Running Hot and Cold
A few weeks ago I said something about “my” 50k’s to a fellow runner who was surprised to learn I’d done any, not that I couldn’t but they just didn’t know I had. This in turn surprised me, only because my mouth is an open spigot and it is safe to assume that anything I have to say has already been said at least once.
The topic returned to mind Sunday after the sauna hell of Tupelo.

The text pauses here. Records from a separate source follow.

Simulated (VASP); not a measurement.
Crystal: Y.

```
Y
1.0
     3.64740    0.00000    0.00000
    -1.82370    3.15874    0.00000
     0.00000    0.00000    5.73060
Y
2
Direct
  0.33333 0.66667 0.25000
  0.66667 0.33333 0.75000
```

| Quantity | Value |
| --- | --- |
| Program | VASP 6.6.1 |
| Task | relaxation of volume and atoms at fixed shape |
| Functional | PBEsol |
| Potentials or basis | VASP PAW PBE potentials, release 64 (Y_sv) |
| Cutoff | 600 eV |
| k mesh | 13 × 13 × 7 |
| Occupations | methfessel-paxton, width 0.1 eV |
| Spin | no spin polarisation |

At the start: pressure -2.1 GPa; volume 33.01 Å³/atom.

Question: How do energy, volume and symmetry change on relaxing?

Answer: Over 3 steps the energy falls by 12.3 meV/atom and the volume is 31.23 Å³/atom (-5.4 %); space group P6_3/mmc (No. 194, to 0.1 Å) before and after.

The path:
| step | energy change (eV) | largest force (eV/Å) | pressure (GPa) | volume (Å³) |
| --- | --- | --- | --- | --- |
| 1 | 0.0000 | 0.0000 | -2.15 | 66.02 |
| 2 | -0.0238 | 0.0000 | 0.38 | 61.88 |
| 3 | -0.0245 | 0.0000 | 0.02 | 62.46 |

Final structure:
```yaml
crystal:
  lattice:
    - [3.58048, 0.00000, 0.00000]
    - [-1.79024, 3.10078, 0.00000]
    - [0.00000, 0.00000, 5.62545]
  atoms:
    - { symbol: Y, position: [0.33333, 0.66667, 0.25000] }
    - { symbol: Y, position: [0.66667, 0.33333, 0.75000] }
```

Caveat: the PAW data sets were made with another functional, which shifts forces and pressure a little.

The 3rd 50k experience about sent poor Sir Hubs over the edge, later causing him to repeatedly use the “S” word in public conversation and I put a voluntary moratorium on the distance until now. The first two were Sylamore Trail, Arkansas in February, 2006 and 2007 and the last was the Stanky Creek Bartlett Ultra in 2007. That first year I got a room at a sweet B&B, comfy and cozy with no kids running in and out of the house and swarming the kitchen in the middle of 2am. I settled down in the soft bed piled thick with quilts and read my book in peace and quiet. I slept like a baby (not the waking, pooping crying kind of baby, the other kind that some other family got) and woke the next morning to four inches of gleaming, glistening, sparkling fresh snow. SNOW!
My friend came crunching across the drive on the crisp snow, air so clear and sharp it seemed to crackle slightly as I walked, the porch lights sending long angled shadows darkening a strip of white where I passed. I could taste the air, clean and slightly damp. We drove to the race start at Angler’s Lodge featuring: Dining – Lodging – Gift, Tackle, & Food Shop – Rental Boats – Guided Trout & Bass Fishing; absolutely awesome. Someone carrying a notebook/clipboard while bundled up like Ralphie Parker shuffled out of the Gift, Tackle & Food Shop and stood in the country road, calling names. ‘NAME!” “HERE!” “NAME” “HERE!” “Terri Clarke” “HERE!” and I was checked off on the list. Everyone accounted for and off we set, small flakes of snow beginning to fall again shining and swirling in the gleam of headlamps and flashlights.
A mile into the race is the Sylamore Creek crossing. We’d had a lot of discussion in the previous weeks, take our shoes off and cross, then put the shoes back on? Carry a dry pair in a plastic bag and stash the wet on the other side behind a rock? Just brave it? The best advice I’d gotten was to get a pair of Injinji and wear them under a pair of smart wool. This would reduce friction and the wool would keep my feet warm – so I plunged in squealing like a girl, feeling my way across the stream bed in a thigh-high swirl of ice cold water.
It hurt! Holy cow, that cold was painful and for several minutes I wondered if it was OK I couldn’t feel my feet. It’s an odd sensation running when you don’t feel your feet connecting with the ground and you get pretty clumsy. We scrambled up the other bank and headed out, warming up by dodging rocks, jumping rocks, tripping over rocks and cursing rocks. The course is an out-and-back, 15-ish (I’ve learned trail runs tend to the -ish side of accuracy on distance) with the aid points at 5, 10 and 15 and then back again. It was perfect mentally because it broke the course up. I only have 5 miles to the aid station. It’s just a five miler, then another five miler, then another. I can do that.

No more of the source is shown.